Recover a non-operational cluster where two of the three nodes are permanently down and not recoverable.

When two of the three NSX Advanced Load Balancer Controller nodes within a cluster are permanently down and not recoverable, the remaining Controller node in the cluster will be marked operationally down due to the lack of a cluster quorum.

Note:

All Service Engines continue to operate in so-called “headless mode”.

The following discusses the steps to be used to return to a highly available three-node cluster:

  1. To recover the cluster, the remaining healthy Controller node needs to be first be converted to a single-node cluster configuration. Thereafter, two new nodes can be added to the cluster.

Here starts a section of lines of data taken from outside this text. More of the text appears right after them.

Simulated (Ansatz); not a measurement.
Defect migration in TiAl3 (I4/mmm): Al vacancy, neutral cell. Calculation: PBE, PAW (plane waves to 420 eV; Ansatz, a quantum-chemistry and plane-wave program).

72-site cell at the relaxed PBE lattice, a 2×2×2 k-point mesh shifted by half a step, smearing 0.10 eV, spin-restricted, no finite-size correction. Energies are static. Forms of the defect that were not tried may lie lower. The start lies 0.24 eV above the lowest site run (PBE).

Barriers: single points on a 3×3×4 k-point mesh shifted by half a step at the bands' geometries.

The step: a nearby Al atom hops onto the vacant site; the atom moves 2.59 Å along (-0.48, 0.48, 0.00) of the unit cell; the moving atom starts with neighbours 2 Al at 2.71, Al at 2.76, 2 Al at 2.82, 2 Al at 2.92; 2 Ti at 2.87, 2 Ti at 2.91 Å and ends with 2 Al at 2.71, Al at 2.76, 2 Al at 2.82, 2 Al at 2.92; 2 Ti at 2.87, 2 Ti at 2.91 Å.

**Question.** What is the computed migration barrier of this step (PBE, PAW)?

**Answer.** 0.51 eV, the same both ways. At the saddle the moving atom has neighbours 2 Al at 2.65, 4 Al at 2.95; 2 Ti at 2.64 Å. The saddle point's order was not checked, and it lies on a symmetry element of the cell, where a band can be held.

  2. There are two ways of recovering a Controller, with configuration and without configuration. It is important to recover one node with configuration to ensure it is made the Controller leader, while other nodes are added as followers to the cluster:

    • To recover a Controller with configuration, use the /opt/avi/scripts/recover_cluster.py script.

    • To recover a Controller without configuration (essentially a factory reset; rarely necessary), use the /opt/avi/scripts/clean_cluster.py script instead. This is not reversible. The Controller will take a longer time to recreate the database. The/opt/avi/scripts/clean_cluster.py script performs the below tasks:

      • By default, this script reboots the connected SEs, unless the script is run with the switch: /opt/avi/scripts/clean_cluster.py --skip-se-reboot. The only way to login to the Controller node after running the Script is to reset the admin password through the UI.

Typical Recovery

To convert the remaining Controller node to a single-node cluster while preserving the NSX Advanced Load Balancer configuration, execute the following script from the root account. If you attempt to execute it from a non-root account, the script will fail with a Permission denied message. Run sudo and enter the admin password to be promoted to root before running the script.

root@controller1:/home/admin# /opt/avi/scripts/recover_cluster.py

The script will ask for confirmation as a precaution and remind the user must run the script as root.

It is highly recommended to power off the other Controllers that were part of the cluster when running the recover_cluster.py script. Failure to do so can put the current and other nodes in an inoperable state.

The script stops all services on the Controller and restarts them. The Controller will be down and inaccessible for a few minutes.

Once the script finishes, you will be able to log into the Controller node as a single-node cluster. To make this a highly available three-node cluster, add two new, unconfigured Controllers nodes to the cluster.